The one question most strategists ask
As a strategist, my job is to ask questions—good, well thought out questions. Between spending my early career as a newspaper journalist and attending graduate school (not to mention developing complex strategies for Fortune 500 companies) I have been trained in the art of question formulation.
When I started teaching strategy in 2015, I was surprised by one of the most common questions most strategists actually have: Where do I start?
Whether speaking with fresh-out-of school strategists or well seasoned ones, this question has come up time and time again. And I could relate. Early in my career, when launching out on a strategy project, I often felt the same. There were so many questions to answers and so much work to do. Where does one start?
I propose there are two reasons why we, as the smart and curious professionals that we are, are asking that seemingly simple question.
- Projects can be complex. There is so much to learn, so much to know. In starting a strategy project, it often feels as if a firehose has been opened and it’s your job to take in an unending amount of often messy and incomplete data.
- We think we should know more than we do. We feel we should be experts on every new project. But while we may have experience in a specific industry, every project comes with a set of nuances that must be interrogated if we are going to produce work that performs.
So, how do we answer this great mystery? I have your answer: You start with stakeholder interviews. Yes, simple one-to-one, conversations with your client or internal team are the answer. (Of course, you will have conducted a literary review of their documentation prior, but really, I see this as step zero.)
Here are the exact steps you’ll want to take.
- Identify and schedule your stakeholders. Ideally, you’ll be speaking with three to 10 people for about 45 minutes each. Clearly you’ll be interviewing your main point of contact, but be sure to include their team and if needed, parallel team members touching the project.
- Develop your stakeholder interview guide. Aim for about 15 to 20 questions that will not only give you key insights into the project but also how your client can win. What will they be reviewed on at the end of the year? What keeps them up at night? What do they need to know but don’t? What does success look like — for both you and them?
- Conduct your interviews. You should be holding individual interviews, never group stakeholder interviews. This is crucial. If you would like to follow up stakeholder interviews with a workshop that is a fantastic next step, but do not undermine yourself by speaking to more than one person at one time. One person at a time means you will get more sincere, truthful answers and avoid group think or other influences.
- Take great notes. I recommend Excel and I like to take all of my notes in one sheet so I can compare answers by question asked. It’s also great to record and transcribe your notes. I like Rev.com which is quick and affordable.
- Finally, analyze and present your notes. Don’t skip the step of understanding where there is alignment and where there is discord. This is one of the most important findings for a strategist as well as the entire team. Create a presentation (just be sure to take out names) that summarizes your findings — especially the areas of disconnect — and present it back to your team as a discussion starter and foundation for future work. Also, revisit it before presenting your final recommendations.

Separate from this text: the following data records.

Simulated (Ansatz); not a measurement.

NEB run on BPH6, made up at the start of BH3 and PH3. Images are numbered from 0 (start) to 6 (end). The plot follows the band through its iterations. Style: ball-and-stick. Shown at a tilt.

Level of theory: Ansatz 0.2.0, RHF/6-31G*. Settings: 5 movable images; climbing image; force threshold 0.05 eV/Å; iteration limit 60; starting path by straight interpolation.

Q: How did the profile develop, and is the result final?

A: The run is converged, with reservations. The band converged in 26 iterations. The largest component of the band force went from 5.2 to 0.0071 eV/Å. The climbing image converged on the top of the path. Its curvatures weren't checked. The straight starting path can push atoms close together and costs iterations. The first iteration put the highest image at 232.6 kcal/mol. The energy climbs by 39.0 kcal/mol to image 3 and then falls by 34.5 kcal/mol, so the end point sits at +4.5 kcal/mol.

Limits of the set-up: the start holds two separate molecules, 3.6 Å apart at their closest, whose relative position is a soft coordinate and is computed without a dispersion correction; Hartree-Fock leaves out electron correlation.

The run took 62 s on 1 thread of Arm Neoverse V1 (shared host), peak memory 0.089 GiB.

Stakeholder interviews are your foundation for any good strategy. They are a relatively light lift and always so tempting to cut. However, skipping this step is fraught with problems because it leaves you guessing. And, as I like to say, in strategy, we don’t guess.
Your next step should include a workshop where you invite your stakeholders as well as a broader group of people. You can dive into some of the same issues you discussed during stakeholder interviews and expand from there.